Similar to its history, the Maldives has a rich culture which continues to be one of its main appeals to tourists. Maldivian culture is mainly derived from numerous sources, with the most important being the country’s proximity to South India and Sri Lanka. It is mainly populated by Indo-Aryans.

The language of the Maldives is of Indo-Iranian Sanskritic origin that points to later influences from the northern part of the subcontinent. Their national language, Dhivehi is closely related to Sinhala. Based on legends, the kingly dynasty which ruled the Maldives in the past originated from there.

These ancient kings are also speculated to have brought the religion of Buddhism from the subcontinent; however, it has not been established. There are similar legends in Sri Lanka but is improbable that Buddhism and ancient Maldive royals both came from that island as none of the chronicles of Sri Lanka mentions the Maldives.

Since 1100 AD, there have also been language and culture influences from Arabia due to its general Islamic conversion during the 12th century, along with its strategic location as a crossroad in the central part of the Indian Ocean.

Culturally, Maldivians feel that they are somehow similar to Northern India because of their language. As a matter of fact, most of the older generations of people living in the Maldives like watching Hindi movies and listening to Hindi songs. Many of the popular Maldivian songs are also based on Hindi tines. Some of the most popular songs in the Maldives would be Bollywood songs, particularly those which are from Mukesh, Mohammad Rafi, Asha Bhonsle and Lata Mangeshkar. Because of this, a majority of the Maldivian songs and dances are influenced by or based in Hindi songs and North Indian dances. They also have the Bodu Beru drumming performances which are believed to have African roots.

The most popular musical instrument in the Maldives would be the bulbul, which is a type of horizontal accordion. It is used in accompanying devotional songs such as the Maadhaha and Maulud.

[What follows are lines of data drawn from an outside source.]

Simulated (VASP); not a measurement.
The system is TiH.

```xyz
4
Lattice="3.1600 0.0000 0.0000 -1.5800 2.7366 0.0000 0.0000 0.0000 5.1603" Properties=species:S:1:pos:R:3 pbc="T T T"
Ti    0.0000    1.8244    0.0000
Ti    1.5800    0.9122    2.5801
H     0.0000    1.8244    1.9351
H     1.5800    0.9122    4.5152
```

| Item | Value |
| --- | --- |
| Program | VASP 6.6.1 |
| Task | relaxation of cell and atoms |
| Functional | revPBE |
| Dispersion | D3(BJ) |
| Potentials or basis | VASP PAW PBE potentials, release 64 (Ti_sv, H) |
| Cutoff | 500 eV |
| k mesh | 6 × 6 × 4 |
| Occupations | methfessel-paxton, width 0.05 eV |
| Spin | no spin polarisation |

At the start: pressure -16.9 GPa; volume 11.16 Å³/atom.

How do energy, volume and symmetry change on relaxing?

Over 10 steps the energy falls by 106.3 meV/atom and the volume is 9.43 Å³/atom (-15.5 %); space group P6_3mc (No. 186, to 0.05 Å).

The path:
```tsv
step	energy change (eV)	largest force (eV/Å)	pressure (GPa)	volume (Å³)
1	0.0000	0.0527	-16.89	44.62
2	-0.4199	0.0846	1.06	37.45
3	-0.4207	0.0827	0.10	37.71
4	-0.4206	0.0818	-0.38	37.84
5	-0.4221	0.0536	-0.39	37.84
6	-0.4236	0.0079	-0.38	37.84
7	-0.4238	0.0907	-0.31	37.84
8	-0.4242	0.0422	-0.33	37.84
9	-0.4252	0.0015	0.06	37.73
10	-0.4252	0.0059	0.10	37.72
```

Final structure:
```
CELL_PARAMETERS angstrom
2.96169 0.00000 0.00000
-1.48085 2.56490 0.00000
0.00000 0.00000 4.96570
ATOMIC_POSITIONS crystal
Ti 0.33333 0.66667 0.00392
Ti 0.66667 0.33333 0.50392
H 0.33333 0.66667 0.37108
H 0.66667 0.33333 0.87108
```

As for marriage, the Maldivian culture shares several aspects with ancient Dravidian culture. They have a strong matriarchal tradition; however one of the unique features of the society in the Maldives would be that there is a high divorce rate by either Islamic or South Asian standards except in Minicoy Island where marriages are a lot more stable.

The Maldives also has its very own film industry though most of the films that they produce are remakes of popular Bollywood movies.

The culture of the Maldives is evident in many of the tombs and mosques which are found throughout the island. Their cemeteries have intricately carved tombstones and their mosque walls are filled with beautiful carvings that have been lifted from the Holy Quran. Some of the best and most popular masterpieces of the Maldives can be found in the Islamic Center. Most of the locals are also skilled in carving beautiful things out of tortoise shells and corals, which they sell to tourists and visitors.